Shale gas and the US energy revolution

"Shale gas innovation has given the US a competitive advantage unlikely to be easily replicated around the world."

Rudolf Leemann

Equity Analyst Chief Investment Office
UBS Wealth Management


Since 2005, new shale gas extraction techniques have led US natural gas production to grow almost twice as fast as its consumption, creating what many now believe to be a US energy revolution. By now, many will have heard of ‘fracking’ or hydraulic fracturing, and horizontal drilling. With these techniques, natural gas, the cleanest fossil fuel, has become abundant in the US, while domestic oil production has also turned around from a previously declining trend.

These innovations have given the US a competitive advantage unlikely to be easily replicated around the world. For one, landowners in the US are also the titleholders of sub-soil resources; nearly everywhere else, governments have the exclusive ownership of such resources. This difference could dictate the speed of the technologies’ adoption. In the US, the interests of the producers (oil and gas revenues) are aligned with the landowners’ (royalty income) and the government’s (tax revenues). Elsewhere, the landowners have little direct benefit from drilling operations while enduring all of its downsides, and thus are likely to oppose development.

The natural choice

The rapid development of natural gas resources has led to an abundance of natural gas supplies, pushing US prices to low levels. Today, natural gas in North America costs less than a fourth of the cost of oil on an energy-equivalent basis. We believe this will prompt fuel switching to natural gas. Energy-intensive industries that have outsourced some production offshore are being drawn back to the US. A recent survey by the Boston Consulting Group shows that more than half of US-based manufacturers with sales exceeding USD 1bn are actively considering ‘re-shoring’ production.

Thriving opportunities

The investment potential of the US energy revolution cuts across many sectors. Industries related to oil and gas have thrived in recent years, with a rapid investment rise in transportation, storage, pipelines, and infrastructure. If the US government approves several liquefaction plant projects this year, as we expect, infrastructure and support services could become a new growth area in 2014. We see opportunities in exploration-and-production, refinery, and pipeline-operator stocks.
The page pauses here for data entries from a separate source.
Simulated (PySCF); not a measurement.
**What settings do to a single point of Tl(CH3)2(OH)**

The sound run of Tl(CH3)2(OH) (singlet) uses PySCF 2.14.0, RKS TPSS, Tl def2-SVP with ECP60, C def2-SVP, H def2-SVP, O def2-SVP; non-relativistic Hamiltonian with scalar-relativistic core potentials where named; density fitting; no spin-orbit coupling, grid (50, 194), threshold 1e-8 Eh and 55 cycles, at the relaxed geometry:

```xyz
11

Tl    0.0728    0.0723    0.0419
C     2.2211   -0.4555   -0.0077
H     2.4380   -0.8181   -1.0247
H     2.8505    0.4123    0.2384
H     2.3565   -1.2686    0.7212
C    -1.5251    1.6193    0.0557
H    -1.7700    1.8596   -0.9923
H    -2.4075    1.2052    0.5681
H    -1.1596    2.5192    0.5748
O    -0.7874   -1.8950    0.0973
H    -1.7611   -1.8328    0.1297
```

At the same time, cheap natural gas is already driving the auto industry to switch to more fuel-efficient vehicles such as hybrids and electric cars. It is also giving a competitive edge to transportation companies, electric power grids, utilities, and energy-intensive industrials such as petrochemicals and steel. We prefer investing in an actively managed, well-diversified investment vehicle that gives broad-based exposure to the different beneficiaries from the trends described in this theme.